Last night as I was running my second 5k in as many weeks, I realized– this is a race, so race it. I never used to wear headphones during races because I felt it was my time to focus on the goal. As my times started to steady, I became more interested in escaping the anxiety of racing and so I started listening to music. While I wasn’t listening to music in my last two races, I realized I may have lost my will in races – to not just truck along, but to really push myself. You can always die after the finish line, but you better make it past it first!
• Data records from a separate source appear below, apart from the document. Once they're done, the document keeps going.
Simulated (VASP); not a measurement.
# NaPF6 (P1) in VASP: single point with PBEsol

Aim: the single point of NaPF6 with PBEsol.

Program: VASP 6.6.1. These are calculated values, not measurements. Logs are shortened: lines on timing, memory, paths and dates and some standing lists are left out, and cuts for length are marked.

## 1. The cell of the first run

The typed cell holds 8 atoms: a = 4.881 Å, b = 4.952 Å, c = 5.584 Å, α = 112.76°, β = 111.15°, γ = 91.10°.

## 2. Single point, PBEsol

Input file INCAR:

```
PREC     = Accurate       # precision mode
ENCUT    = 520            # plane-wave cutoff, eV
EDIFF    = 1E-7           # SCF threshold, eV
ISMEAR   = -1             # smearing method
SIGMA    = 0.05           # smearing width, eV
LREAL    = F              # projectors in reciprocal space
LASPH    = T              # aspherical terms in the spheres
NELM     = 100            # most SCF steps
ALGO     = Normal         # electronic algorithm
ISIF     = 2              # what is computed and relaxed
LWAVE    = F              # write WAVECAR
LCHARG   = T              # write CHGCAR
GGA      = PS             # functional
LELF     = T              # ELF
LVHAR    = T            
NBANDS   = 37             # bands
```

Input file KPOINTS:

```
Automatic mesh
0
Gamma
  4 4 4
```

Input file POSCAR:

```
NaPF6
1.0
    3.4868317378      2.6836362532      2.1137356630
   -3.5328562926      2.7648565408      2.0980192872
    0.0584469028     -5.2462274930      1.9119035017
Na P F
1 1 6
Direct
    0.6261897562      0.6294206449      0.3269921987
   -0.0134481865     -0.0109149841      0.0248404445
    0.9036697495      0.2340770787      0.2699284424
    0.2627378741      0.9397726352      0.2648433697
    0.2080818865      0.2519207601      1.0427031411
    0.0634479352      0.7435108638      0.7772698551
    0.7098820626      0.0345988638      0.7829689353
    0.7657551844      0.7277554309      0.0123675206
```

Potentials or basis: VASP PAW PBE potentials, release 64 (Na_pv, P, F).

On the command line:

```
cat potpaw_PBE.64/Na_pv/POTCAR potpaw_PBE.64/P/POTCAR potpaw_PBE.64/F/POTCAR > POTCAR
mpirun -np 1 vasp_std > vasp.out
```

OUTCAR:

My first mile came up faster than expected, my second was slow as I tend to get in the middle miles, and my third, I kicked it up a notch after my competitive streak finally kicked in. There was a girl I was neck and neck with. It was almost enjoyable running behind her because she had these intricate straps on the back of her sports bra that I was admiring. But when she muttered to me, “let’s keep it up,” my racing anxiety kicked in. At that moment, just like any other when I’m pacing against someone else, my inner voice starts freaking — “don’t let them win!” vs. “let them go ahead, end this anxiety!” For a moment I thought, it’s okay if she gets a little ahead, as long as I stay close behind, I’ll surely get her in the end. But then I thought, this is a race. It’s like when I’m driving a car on the highway and all of a sudden I notice I’m going 55, when I should be going 65. I push harder on the pedal and kick it up a notch. It’s not like it takes much more energy for me to do, I just need to stay present and focused so I so don’t start slowing down again. With that in mind, I kicked it up a notch. As I shifted gears, I could tell she was trying to stay with me, but she wasn’t going to be able to stay next to me. With less than a mile to go, I thought about my recent 800m (1/2mi) track repeats, which if you added two together were a sub 7-minute mile. I knew I had the speed. My competitive spirit pushed me all the way to the finish, pushing past the others around me.
After staggering toward the water, I noticed my competitor and congratulated her on the race and thanked her for the push. I also muttered something about liking her sports bra, but I was a bit out of it at the moment and I don’t think she understood what I was talking about. I then bumped into a few people as I made my way to the side of the finish area to wipe my eyes. Sweat was pouring in and blinding me. I couldn’t just wipe my eyes since I had mascara on, and my shirt was too sweaty to absorb anything. So I just kept wiping my forehead for a while until I managed to clear the way of future sweat and was able to continue on.
So far this summer, I’ve run 3 5ks.
|RACE||OFFICIAL||MILE 1||MILE 2||MILE 3|
|6.7 Prospect P||23:54 / 7:43||7:46 (HR 174)||7:36 (HR 165)||7:39 (HR 165)|
|7.17 Prospect P||24:03 / 7:54||7:45 (HR 157)||8:16 (HR 166)||7:37 (HR 166)|
|7.27 Central P||23:04 / 7:26||7:18 (HR 159)||7:38 (HR 167)||7:09 (HR 169)|
Race 1, 58% I was running in perform zone (80% of HR) and 41% in peak (90% of HR)
Race 2, 80% I was running in perform zone (80% of HR)
Race 3, 57% I was running in perform (80% of HR) and 39% in peak (90% of HR)
I don’t quite understand heart rate, but it’s interesting when you look at it compared to my varying paces. Any insight into this?